Here are a few solutions:

a) The iron chariots and the iron objects mentioned in the law could simply be things that are sharp. The chariots could be armed with scythes as the Douay Rheims translation suggests, and the iron objects in the law could be sharp objects. Og's bed could be a very isolated item in meteoric iron.

The reason this would work is, barzel does not just mean "iron" the metal, it means also "sharp object" more specially "axe" ....

On this theory too, "bikli barzel" in Numbers 35 would be better translated as "sharp objects" or "sharp tools" than as objects or tools actually made of iron, and a bronze or stone knife would be a more probable itemization than an iron bar.

b) But it could be that meteoric iron had actually been used on the chariots too. They could have had a fright of meteoric iron as endowed with mysterious properties, or they could have had the sun reflected more glaringly in a surface of meteoric iron than in bronze, so the men of Juda were blinded by sunlight.

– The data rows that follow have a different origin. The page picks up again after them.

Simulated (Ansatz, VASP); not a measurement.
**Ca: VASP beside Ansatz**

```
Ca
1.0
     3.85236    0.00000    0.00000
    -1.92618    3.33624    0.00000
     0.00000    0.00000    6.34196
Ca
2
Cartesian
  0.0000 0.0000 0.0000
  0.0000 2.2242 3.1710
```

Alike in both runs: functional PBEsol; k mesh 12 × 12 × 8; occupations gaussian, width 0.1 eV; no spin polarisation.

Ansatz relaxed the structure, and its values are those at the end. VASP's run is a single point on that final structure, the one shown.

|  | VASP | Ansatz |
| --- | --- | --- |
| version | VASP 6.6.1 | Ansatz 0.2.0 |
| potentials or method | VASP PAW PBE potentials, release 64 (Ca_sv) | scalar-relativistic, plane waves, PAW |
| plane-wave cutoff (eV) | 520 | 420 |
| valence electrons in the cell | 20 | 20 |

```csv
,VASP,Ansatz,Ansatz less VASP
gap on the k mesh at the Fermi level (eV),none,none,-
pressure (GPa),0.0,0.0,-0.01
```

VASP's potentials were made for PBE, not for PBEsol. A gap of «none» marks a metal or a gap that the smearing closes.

c) Or, archaeologists are wrong on when iron became a commonly used metal.

Given that lots of what is preserved to us, what they dig up, comes from graves. It was arranged in certain ways to escape normal processes of entropy. Bronze would have been more likely to put in a grave than iron which one could still use.

B) Horses and horseriding

Except, that seems by now to be a fixed problem:

somewhere else: Inerrancy of OT: Riding in King David's Day!
https://notontimsblogroundhere.blogspot.com/2024/09/inerrancy-of-ot-riding-in-king-davids.html


C) Haven't thought of it yet ...

Hans Georg Lundahl
Paris
St. Bertin, Abbot
5.IX.2024

* Catholics and Orthodox in these chronologies count on a short soujourn, Exodus 430 years from when Abraham got the promise = when he was 75, 75 + 430 = 505.